Roads roundup

Opposition to the Stonehenge Tunnel is building. On World Heritage Day this Saturday (18 April), the Stonehenge Alliance is calling on political leaders to pledge their support for safeguarding the Stonehenge World Heritage Site (WHS). Current proposals to widen the A303 with a short tunnel threaten the future of this landscape, the alliance says. With only a few weeks before the General Election, the Alliance is asking politicians for a commitment to protecting the whole of the WHS, in line with the UK’s obligation under the UNESCO World Heritage Convention. There are growing petitions internationally and in the UK against the project. 

Industry has responded to Labour’s pledge to spend an additional £300M on potholes on top of the £400M already allocated by the Coalition. Chief executive of the Civil Engineering Contractors Association Alasdair Reisner said: "Councils estimate that £12 billion worth of repairs are needed in England alone to bring the network up to scratch. This growing backlog of work must trigger an urgent rethink of the way repairs are funded. A one-off programme of intensive improvements to local roads would significantly reduce the long-term cost of maintaining the network. But there is a need for a new funding model to tackle highways maintenance once and for all. To ensure there is enough money for highways maintenance alongside other major infrastructure projects, we have proposed wider use of prudential borrowing, while consideration should also be given to private finance models and the targeted use of local authority reserves.”

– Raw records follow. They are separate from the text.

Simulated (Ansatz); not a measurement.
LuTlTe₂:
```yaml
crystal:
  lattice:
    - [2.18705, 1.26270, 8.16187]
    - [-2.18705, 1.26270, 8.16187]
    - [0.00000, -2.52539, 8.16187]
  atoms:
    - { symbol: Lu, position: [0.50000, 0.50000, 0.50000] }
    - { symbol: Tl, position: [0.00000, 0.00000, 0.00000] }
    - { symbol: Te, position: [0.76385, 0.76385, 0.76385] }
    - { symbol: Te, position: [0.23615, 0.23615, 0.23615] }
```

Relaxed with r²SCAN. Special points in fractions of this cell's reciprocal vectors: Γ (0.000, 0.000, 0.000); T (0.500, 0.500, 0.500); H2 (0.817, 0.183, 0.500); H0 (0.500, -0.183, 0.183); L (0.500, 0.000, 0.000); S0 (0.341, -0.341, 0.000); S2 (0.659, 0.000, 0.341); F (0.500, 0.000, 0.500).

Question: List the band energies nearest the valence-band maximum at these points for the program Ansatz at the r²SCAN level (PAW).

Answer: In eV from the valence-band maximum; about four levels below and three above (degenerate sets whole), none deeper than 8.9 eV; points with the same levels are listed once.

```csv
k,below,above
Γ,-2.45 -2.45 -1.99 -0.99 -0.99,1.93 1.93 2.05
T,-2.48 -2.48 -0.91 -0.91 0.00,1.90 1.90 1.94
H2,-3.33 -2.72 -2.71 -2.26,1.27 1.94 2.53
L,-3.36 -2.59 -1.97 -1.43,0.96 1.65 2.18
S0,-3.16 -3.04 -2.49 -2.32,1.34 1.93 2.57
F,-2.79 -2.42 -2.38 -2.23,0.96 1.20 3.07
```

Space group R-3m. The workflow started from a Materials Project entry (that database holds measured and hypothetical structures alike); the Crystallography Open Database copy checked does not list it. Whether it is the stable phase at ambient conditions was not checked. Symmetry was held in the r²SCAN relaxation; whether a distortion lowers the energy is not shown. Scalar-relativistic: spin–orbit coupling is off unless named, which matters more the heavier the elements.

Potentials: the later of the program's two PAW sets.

The Asphalt Industry Alliance is calling on whoever makes up the next government to recognise the importance of making a commitment to local road funding a priority. “It is disappointing to see that there is little – if any – reference to roads in the election manifestos of the main political parties,” said AIA chairman Alan MacKenzie. “Under current funding commitments every mile of our motorways and trunk roads will receive £1.4 million funding over the next six years while our local roads will see just £31,000 per mile. This is only enough for local authorities to keep pace with repairs but will do nothing to tackle the backlog or prevent continuing deterioration. It is critical that any incoming government recognises the importance of the funding commitments that are already in place, and the need to reach a position where our roads are maintained properly.”

Highways England is to hold briefing events on the new road maintenance regime to be trialled in the East Midlands as an alternative to the Asset Support Contract regime allowing the agency to adopt a more hands-on client role and smaller works packages. The events will be held on the 2nd and 3rd of June and 13 July.